Apple iBooks 2 Hopes To Reboot Textbooks

iBooksApple appears to be digging into some of its own roots in the 1980s as a darling of the education market in the company’s new push to “reinvent” textbooks. Citing the high cost of school system books and the low levels of engagement among students with them, Apple executives took to the stage in New York yesterday to roll out new iPad apps and authoring tools designed to make school reading lists more fun, affordable and easier to develop.

The iBooks 2 app for iOS, released yesterday, offers more app-like interactivity in downloadable books. Text now has greater pinch and zoom capabilities, with features such as text highlighting, study card creation, and integrated glossaries. Phil Schiller, SVP of Worldwide Marketing for Apple, stated: “Now with iBooks 2 for iPad, students have a more dynamic, engaging and truly interactive way to read and learn, using the device they already love.”

On the supply side, Apple is offering the iBooks Author app that uses a Mac to create these embedded effects in texts and allows them to be published in the Apple Bookstore. Designed for non-professionals, the tools offer drag- and-drop and template approaches to book design.

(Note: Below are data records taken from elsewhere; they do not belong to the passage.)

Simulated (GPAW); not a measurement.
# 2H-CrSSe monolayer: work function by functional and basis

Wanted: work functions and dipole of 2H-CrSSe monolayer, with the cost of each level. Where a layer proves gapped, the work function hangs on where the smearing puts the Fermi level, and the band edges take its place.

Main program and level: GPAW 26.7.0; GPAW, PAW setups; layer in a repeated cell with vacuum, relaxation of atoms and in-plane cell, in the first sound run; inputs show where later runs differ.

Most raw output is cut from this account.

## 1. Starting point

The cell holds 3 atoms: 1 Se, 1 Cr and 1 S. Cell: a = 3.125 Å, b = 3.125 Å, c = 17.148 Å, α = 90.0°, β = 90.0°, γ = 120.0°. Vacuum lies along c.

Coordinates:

The iBooks store was populated by eight initial texts aimed at the secondary and primary markets with $14.99 price points. Apparently, Apple intends to do to textbooks what it has done to music -- encourage lower pricing in return for massive and easy purchase and distribution. McGraw Hill Education and Pearson are among the early partners in this venture, and both are already represented in the textbook library.

Apple has also added a new iTunes U app that pulls together course materials into a single library. Lectures, quizzes, syllabi and other materials are all available. Apple claims there are a total of 20,000 educational apps now available. 

One of the models that seemed to be introduced but not emphasized in the presentation was episodic book distribution. To demonstrate the capabilities of the new iBooks format, the E.O. Wilson book "Life on Earth" is offered in a free sample version. According to the book information, subsequent chapters will be released over the next year.  

For media companies and marketers outside of the education arena, the iBooks 2 and authoring tools could open up a range of new content models. Conceivably, brands could create multimedia book experiences that have the functionality of apps but the heft and utility of books. The authoring tools and episodic models could help media and marketers see the bookstore as a place to distribute and market pamphlets, sponsored or branded books.    

In challenging the pricing and distribution models of secondary and higher education, Apple is taking on an entrenched ecosystem. While the likes of Pearson and McGraw-Hill are sizable allies, decisions about school and class texts are complex, highly localized and immersed in bureaucracy.

Forrester analyst Sarah Rotman Epps writes at the company blog: “Large publishers will still dominate the majority of content sales nationwide; new apps will be largely supplemental to traditional or digital textbooks. But over time, we expect more widespread sales erosion for large publishers, which will try to recoup some value by acquiring the smaller app innovators.”

She sees potential for a surge of third parties helping publishers to enhance their works for digital distribution. But for now, digital textbooks only account for 2.8% of the $8 billion higher-education textbook market.